Quite how I was cured of my affliction is another topic but the fact that I can now run a video-conference is a matter of wonder to more than just myself. It is simpler than the computer I am using for this article. There are technical terms but the Idiot's Guide To Video-conferencing can be written up on one side of A4. Anyway, a serious question is begging. What does video-conferencing mean for my school?

It allows us to respond to pupil demand for new subjects. Our partnership with Aberdeen College means that more than 40 of our pupils will be taking Intermediate 2 psychology. The school is also able to offer philosophy at Higher level. The college provides qualified lecturers who work with me to produce first-class teaching and learning approaches.

The FE lecturer is responsible for the professional expertise in the subject and I, as a classroom teacher, am responsible for the development of appropriate teaching strategies to ensure that the materials are ably communicated.

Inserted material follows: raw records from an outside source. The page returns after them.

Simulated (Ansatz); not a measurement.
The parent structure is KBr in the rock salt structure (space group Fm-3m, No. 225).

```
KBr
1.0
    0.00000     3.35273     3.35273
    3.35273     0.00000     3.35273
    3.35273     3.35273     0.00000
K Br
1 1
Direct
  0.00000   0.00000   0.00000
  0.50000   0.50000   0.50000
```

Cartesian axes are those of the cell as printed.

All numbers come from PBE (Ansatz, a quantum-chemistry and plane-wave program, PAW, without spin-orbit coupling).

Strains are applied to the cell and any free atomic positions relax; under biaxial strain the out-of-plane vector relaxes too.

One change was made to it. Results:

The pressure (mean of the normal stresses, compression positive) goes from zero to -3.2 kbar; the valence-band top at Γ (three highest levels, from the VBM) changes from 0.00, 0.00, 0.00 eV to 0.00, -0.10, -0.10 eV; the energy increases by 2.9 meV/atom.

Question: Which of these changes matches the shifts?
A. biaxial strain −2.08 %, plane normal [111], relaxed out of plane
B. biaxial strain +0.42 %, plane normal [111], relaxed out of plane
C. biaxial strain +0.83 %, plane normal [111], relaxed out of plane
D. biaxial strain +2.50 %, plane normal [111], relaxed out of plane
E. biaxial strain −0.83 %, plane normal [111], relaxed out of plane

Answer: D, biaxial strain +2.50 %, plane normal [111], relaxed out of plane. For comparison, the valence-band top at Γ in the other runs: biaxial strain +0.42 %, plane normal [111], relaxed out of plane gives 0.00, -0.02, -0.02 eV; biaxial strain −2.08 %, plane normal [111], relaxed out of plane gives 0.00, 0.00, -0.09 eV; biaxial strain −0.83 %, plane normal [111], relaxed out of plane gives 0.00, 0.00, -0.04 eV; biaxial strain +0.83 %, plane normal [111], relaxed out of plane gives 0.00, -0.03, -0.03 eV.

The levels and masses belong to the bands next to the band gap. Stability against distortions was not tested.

Video-confrencing is sometimes mistakenly viewed as an easy option. Flick the switch and let the guy at the other end do the business with the class. Critics also claim that it will destroy the need for flesh and blood entities in the classroom. Our experiences suggest the contrary. The lecturers and I have spent a great deal of time talking and developing familiarity with each another so that we are able to be honest about what works and what doesn't.

As for cutting down on teaching time, Forres is about to appoint another teacher mainly because of the interest generated by the new courses.

The will to make it happen by the practitioners on the ground is not enough to guarantee success. It is vital that the managers of the establishments concerned are 100 per cent behind the project. Lip-service is not enough. In our case the managers in the school and the college were prepared to take a risk.

Sometimes schools have to acknowledge that what they offer in the shape of a curriculum in the senior school is all too meagre. New school subjects such as psychology and philosophy can mount a serious challenge to the traditional mathematics, history and three sciences. Yes, I know that's heresy - send in the letters if you want to let off steam.

Two final observations. On a light note, video-conferencing is good for the diet because seeing yourself on the screen can be a salutary exercise. And I wouldn't want you to go away with the idea that this whole exercise is stress free.

In a recent nightmare I was piloting a huge jumbo jet and was frantically searching for somewhere to land when I woke with a start and realised that I had landed already.

Sometimes I feel a bit like that when I am sitting with a remote control in my hand zooming in and out.

But then I remember that we are "working together apart" and, as the kids would say, it's cool.